So, why does quantum matter now, how does it differ from classical computing, which problem classes are ripest to deliver value, and how can organizations move to benefit from this technology in the near future?
Classical computers encode information in bits (0/1) and apply deterministic logic gates. Quantum computers encode information in the quantum states of quantum bits, also known as “qubits,” and evolve those states with gate operations in the form of unitary matrices. In simpler terms: they offer a new way to represent information and can perform a more complex suite of operations on that information.
These new methods are made possible by quantum phenomena like superposition and entanglement. Superposition lets us encode more information into qubits than we can encode into classical bits, while entanglement lets qubits communicate in ways that are innately inaccessible to classical computing. Together, they allow us to develop whole new classes of algorithms that cannot be usefully run with classical hardware alone, some of which might solve certain complex problems exponentially faster than existing techniques. Some of these algorithms have the potential for speedups that address real-world problems, or new insights that would not be achieved with classical methods alone.
The universe runs on quantum mechanics. So do quantum computers. So it makes sense that they would often be the best method for solving certain kinds of problems.
IBM believes that the future of computing is quantum centric supercomputing (QCSC). In QCSC, we think of CPUs, GPUs, and quantum processing units, or QPUs as different resources that work together to solve a problem. Quantum accelerates the hardest subroutines; Classical resources perform the tasks they’re already well-suited to run while aiding in orchestrating and optimizing at scale. GPUs can handle tensor calculations, or offload some of the computational tasks from the QPU and aid in correcting errors innate to quantum computation.
Quantum computing offers transformative potential. The field is advancing across hardware, software, and algorithms fast enough that leaders should begin engaging, and rigorously enough that they should learn to separate substance from hype.
Scott Crowder, Vice President, IBM Quantum Adoption and Business Development
In the last decade, the community has made impressive strides building fast, accurate, and modular systems capable of initializing, evolving, and measuring quantum states with high fidelity – hardware practical enough for real-world enterprise use.
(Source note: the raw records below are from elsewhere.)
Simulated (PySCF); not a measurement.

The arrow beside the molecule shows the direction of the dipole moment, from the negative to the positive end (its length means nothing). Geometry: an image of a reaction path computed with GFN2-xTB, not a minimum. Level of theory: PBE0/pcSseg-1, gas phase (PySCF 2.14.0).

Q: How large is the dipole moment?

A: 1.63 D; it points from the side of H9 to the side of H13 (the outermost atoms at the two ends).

The recent generation of IBM quantum computers achieve speed, connectivity between qubits, and low enough error rates that make quantum advantage feasible, which is why we expect the first credible claims of advantage in 2026.
Using advanced couplers capable of linking quantum chips, we plan to connect more than 1,000 physical qubits capable of running 15,000 gates (steps in a quantum execution) by the end of 2028. We expect to take that further with fault tolerant error correction codes, achieving 100 million gates on 200 logical qubits by the end of 2029. That scale will unlock new frontiers for quantum computation.
A fast, feature rich SDK is essential so software isn’t the bottleneck in hybrid workflows. Qiskit, the most popular open source quantum SDK, emphasizes both speed and quality of transpiled circuits. This is critical when classical and quantum resources work together. Combined with the IBM Quantum Platform, users have access to community-built functions that accelerate their workloads and integration with critical HPC tools like Prefect and Slurm.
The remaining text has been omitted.